More R.E.M Lyric Reading

On “Fire, or “One I Love

Lyric poetry in rock music is a speaking of the soul to the one loved. That’s why this one catches, as a rarefied essence. And it is fire. He does not sing the lines: ‘(she is coming down on her own now).” That is strange. It is to the one he has left behind because she did not come along on her own. So it is like Airplane’s “I saw you/ “Comin’ Back to Me.” That is just a dream.

Losing My Religion:

From Songmeanings.com

Oh, life is bigger
It’s bigger
Than you and you are not me
The lengths that I will go to
The distance in your eyes
Oh no, I’ve said too much
I set it up

That’s me in the corner
That’s me in the spotlight
Losing my religion
Trying to keep up with you
And I don’t know if I can do it
Oh no, I’ve said too much
I haven’t said enough

I thought that I heard you laughing
I thought that I heard you sing
I think I thought I saw you try

Every whisper
Of every waking hour
I’m choosing my confessions
Trying to keep an eye on you
Like a hurt lost and blinded fool, fool
Oh no, I’ve said too much
I set it up

Consider this
Consider this
The hint of the century
Consider this
The slip that brought me
To my knees, failed
What if all these fantasies
Come flailing around?
Now I’ve said too much

I thought that I heard you laughing
I thought that I heard you sing
I think I thought I saw you try

But that was just a dream
That was just a dream

That’s me in the corner
That’s me in the spotlight
Losing my religion
Trying to keep up with you
And I don’t know if I can do it
Oh no, I’ve said too much
I haven’t said enough

I thought that I heard you laughing
I thought that I heard you sing
I think I thought I saw you try

But that was just a dream
Try, cry
Why try?
That was just a dream, just a dream, just a dream
Dream

“Losing my religion” of course intends the cliche,’ which, despite what is said, means more than exasperated or angry: it means being disillusioned. It means seeing beyond a love or the illusion of love, as in the opening and closing lines. The lengths equal to the distance in the eyes of the one loved is a nice line. But the analogy of love and faith is what catches the unconscious, as we secretly desire a spiritual lyric poetry. He sees himself, in the corner, seeing what disillusioned. If he refers to the spotlight of his own stage, seeing himself as the frontman of R.E.M., it means something like that the exasperation of love has led to the inspiration of R.E.M. lyrics. Losing my religion is then near to “losing my sanity” with losing the faith from the love- again despite what is said, that the song is about romantic rather than religious matters. It is similar then to when Jack White says,”I’ve been talkin’ to myself because I can’t forget…”

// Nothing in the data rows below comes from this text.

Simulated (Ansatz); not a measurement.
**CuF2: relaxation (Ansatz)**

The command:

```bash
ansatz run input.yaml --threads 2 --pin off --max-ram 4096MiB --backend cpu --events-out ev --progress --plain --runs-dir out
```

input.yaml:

With a lyric poet as Stipe, his mere loves ARE of general significance.

Here is the collected wisdom on the matter:

Wikipedia: “Stipe has repeatedly stated that the song’s lyrics are not about religion. The phrase “losing my religion” is an expression from the southern region of the United States that means “losing one’s temper or civility” or “feeling frustrated and desperate.”[10] Stipe told The New York Times the song was about romantic expression.[11] He told Q that “Losing My Religion” is about “someone who pines for someone else. It’s unrequited love, what have you.”[12] Stipe compared the song’s theme to “Every Breath You Take” (1983) by The Police, saying, “It’s just a classic obsession pop song. I’ve always felt the best kinds of songs are the ones where anybody can listen to it, put themselves in it and say, ‘Yeah, that’s me.'”[13]

This disillusionment leads to what may be indistinguishable from madness, though it is temporary, and related to the inspiration. The indication of the Police song about unrequited love and obsession is very interesting. While Sting seems in error, Stipe seems correct in his response to “obsession,” from the first line. He means by this a true love, which is self sacrificing. It is of the sort that one does not love in this way again. The song may even communicate this correct response to the circumstance of one’s one crucial love.

R.E.M. – Losing My Religion (Official Music Video) https://youtu.be/xwtdhWltSIg via @YouTube

The video is full of clues, including the “hint of the century.” It is as much a primary work of art as is the song. The writing that appears in a flash is da Vinci’s discovery and invention of the helicopter. This, the helicopter, is related to the theme of wings and sprouting wings. It would be the modern, mechanistic and artificial mode of ascent, as opposed to the natural development of love. The groups of figures are, first, the band, Second a group from Art, From what first appeared to me as Peter Breugels and da Vinci’s School of Athens and the Death of Marat or the tragedy of the French Revolution. It is , a set of definite references to Art history, Caravaggio and certain others, woven to tell a story. I do not understand the Persian and Hindu references, but this would make a third group. The spotlight, and the work of music, is represented by a fourth group, the communist workers, and in one scene these are him singing. It is difficult to place the homo-eroticism and the conflict regarding the princess and the angel wings, but the question concerns eros, ascent and sin. “Choosing my confessions” coincides in the video with homoerotic sin, or a festering of the appetites in a deserted love, as Nash says, “I embrace the many colored beast.” We will be working on the meaning through the video, as Stipe said in a 2004 concert that the song belongs to us, the fans, and refers to a collective matter as well, expressing something for us and for the age.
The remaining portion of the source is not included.